Please note that the original article is in Japanese. The following is a summary of its content.
Japan’s Governance Baseline for Listed Companies
Under Japan’s Company Act, companies that are both “Large Companies” and “Public Companies” must adopt one of three robust governance structures.
A Japanese venture company listing on Nasdaq will become a “Public Company” and will almost certainly meet the “Large Company” definition (over ¥500M capital or ¥20B in liabilities). Therefore, a company aiming for Nasdaq must, at a minimum, comply with Japan’s highest domestic governance standards.
The Three Japanese Governance Models
The Japan Company Act provides three options for corporate governance structures:
- Company with Statutory Auditors: Auditors are independent of the Board of Directors and audit the directors’ execution of duties.
- Company with Audit and Supervisory Committee: A committee within the Board of Directors is responsible for auditing, providing a more integrated check function.
- Company with Nominating Committees: This is the U.S-style model where the Board of Directors focuses on supervising “Executive Officers” who manage daily operations. The Board has three sub-committees (Nominating, Audit, Compensation).
Standard Nasdaq Governance Requirements (Rule 5600 Series)
A standard U.S. company listing on Nasdaq must comply with the Rule 5600 series, which requires:
- Board of Directors: A majority of the board must be composed of independent directors. (Note: The U.S. definition of “independent” is not identical to Japan’s “outside” director).
- Audit Committee: Must be composed of at least three independent directors, one of whom must be a “financial expert.”
- Compensation Committee: Must be composed of independent directors.

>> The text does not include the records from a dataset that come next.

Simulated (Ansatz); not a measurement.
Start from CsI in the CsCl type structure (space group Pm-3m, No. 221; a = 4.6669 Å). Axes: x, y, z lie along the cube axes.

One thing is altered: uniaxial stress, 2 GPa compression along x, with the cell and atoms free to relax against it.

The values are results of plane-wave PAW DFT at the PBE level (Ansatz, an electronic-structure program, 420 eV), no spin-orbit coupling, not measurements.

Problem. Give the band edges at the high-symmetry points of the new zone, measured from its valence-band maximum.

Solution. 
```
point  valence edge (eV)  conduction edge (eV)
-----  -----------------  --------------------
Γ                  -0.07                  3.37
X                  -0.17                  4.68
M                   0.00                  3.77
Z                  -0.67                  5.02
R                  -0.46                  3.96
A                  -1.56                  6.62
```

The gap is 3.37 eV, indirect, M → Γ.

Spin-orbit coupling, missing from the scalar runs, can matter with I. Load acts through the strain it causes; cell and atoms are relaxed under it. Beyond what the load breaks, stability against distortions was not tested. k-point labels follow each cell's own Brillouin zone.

- Nominating Committee: Must be composed of independent directors.
For IPOs, Nasdaq provides a phase-in period (typically one year) for companies to become fully compliant with these independence rules.
The Foreign Private Issuer (FPI) Exemption
Crucially, Nasdaq provides a significant exemption for Foreign Private Issuers (FPIs) under Rule 5615(a)(3).
An FPI may follow its “home country practice” (i.e., one of the Japanese models) in lieu of the Nasdaq 5600 series governance requirements.
To use this exemption, the FPI must:
- Disclose: Publicly disclose in its annual report (or registration statement) each Nasdaq requirement that it does not follow.
- Describe: Describe the home country practice it follows instead.
The Critical Exception to the Exemption: This FPI exemption is not a complete waiver. An FPI must still comply with Nasdaq’s Audit Committee rules (Rule 5605(c)(3)), including its specific requirements for independence, function, and responsibility.
How U.S.-Listed Japanese Companies (as of 2018) Approach Governance
An analysis of the 12 Japanese companies listed on Nasdaq and the NYSE in 2018 shows a split approach:
- “Home Country Practice” Model (e.g., Toyota, Canon, Honda, LINE): These companies operate under the traditional Japanese “Statutory Auditor” or “Audit & Supervisory Committee” models. They rely on the FPI exemption and have boards with 30-40% outside directors.
- “U.S.-Style” Model (e.g., Sony, Orix, Mitsubishi UFJ, Mizuho): These companies (mostly financial institutions) have adopted the “Nominating Committee” structure. Their board composition is much closer to U.S. standards; Sony’s board, for example, is composed of 10 outside directors out of 13, and Orix’s three key committees are composed entirely of outside directors.
In summary, all Japanese companies on U.S. exchanges use the FPI exemption to some degree (as they are governed by Japanese law), but those using the Nominating Committee structure are designed to be much more closely aligned with U.S. governance ideals.